Since September 2008 the lightning protection industry has been working to BSEN62305. The main difference between this and the previous British Standard (BS6651) was the introduction of a complex risk analysis calculation to establish which of four levels of protection should be applied to a particular structure. Levels, or Classes of protection, range from 1 to 4 and are dependent on a number of factors, the major contributor being the actual physical size of the structure to be protected. Level 1 is the most stringent through to level 4 being the least in terms of the amount of protection actually required. This inevitably gives rise to price differences between the various levels at quotation stage.
All Churchill’s lightning protection designers hold an ATLAS (The Association of Technical Lightning and Access Specialists) certificate of accreditation to demonstrate design competence, and are trained in the use of industry specific software to carry out these risk analysis and the subsequent design.
Until our sector is fully up to speed with how to complete the new risk assessments the very real risk is that companies may either through lack of training, or perhaps even in an attempt to achieve commercial gain choose to endorse Lightning Protection designs and installations which are non-compliant with BSEN62305 by using the incorrect level of protection.

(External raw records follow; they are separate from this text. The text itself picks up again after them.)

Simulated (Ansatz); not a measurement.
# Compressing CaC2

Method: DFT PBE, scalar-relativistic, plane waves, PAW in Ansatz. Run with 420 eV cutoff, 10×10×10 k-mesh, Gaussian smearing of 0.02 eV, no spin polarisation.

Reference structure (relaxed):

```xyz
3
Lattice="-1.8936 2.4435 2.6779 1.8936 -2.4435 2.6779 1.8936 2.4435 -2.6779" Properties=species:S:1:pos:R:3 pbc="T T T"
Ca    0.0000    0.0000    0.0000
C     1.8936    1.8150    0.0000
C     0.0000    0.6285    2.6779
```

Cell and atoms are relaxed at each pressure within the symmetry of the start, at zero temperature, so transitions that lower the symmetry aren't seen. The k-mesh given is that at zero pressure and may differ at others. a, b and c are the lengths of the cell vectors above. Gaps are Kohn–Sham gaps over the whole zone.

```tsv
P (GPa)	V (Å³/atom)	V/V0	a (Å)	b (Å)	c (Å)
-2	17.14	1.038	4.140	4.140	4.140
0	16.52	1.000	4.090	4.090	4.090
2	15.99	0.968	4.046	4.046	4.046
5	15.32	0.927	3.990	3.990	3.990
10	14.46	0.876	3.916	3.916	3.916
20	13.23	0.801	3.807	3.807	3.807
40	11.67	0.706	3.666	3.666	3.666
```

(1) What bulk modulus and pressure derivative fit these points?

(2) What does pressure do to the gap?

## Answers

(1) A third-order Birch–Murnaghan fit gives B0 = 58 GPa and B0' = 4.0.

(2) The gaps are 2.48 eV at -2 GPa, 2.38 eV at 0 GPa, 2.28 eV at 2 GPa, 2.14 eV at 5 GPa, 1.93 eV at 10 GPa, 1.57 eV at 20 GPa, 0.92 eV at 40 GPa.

For example, a group of structures physically linked together have to be classed as one complete structure and would therefore warrant a greater level of protection (possibly level 1 or 2) at a greater cost implication than if they were completely isolated, where they may only warrant a level 4 for instance.
“Loss of human life” is the primary reason for providing protection in the first instance. The final level of protection based on the information available to the designer is therefore of critical importance for obvious reasons. The responsibility for which, as well as the financial risk to rectify any non- compliance, may well fall on the original contractor or indeed the client.
Something to be avoided at all costs.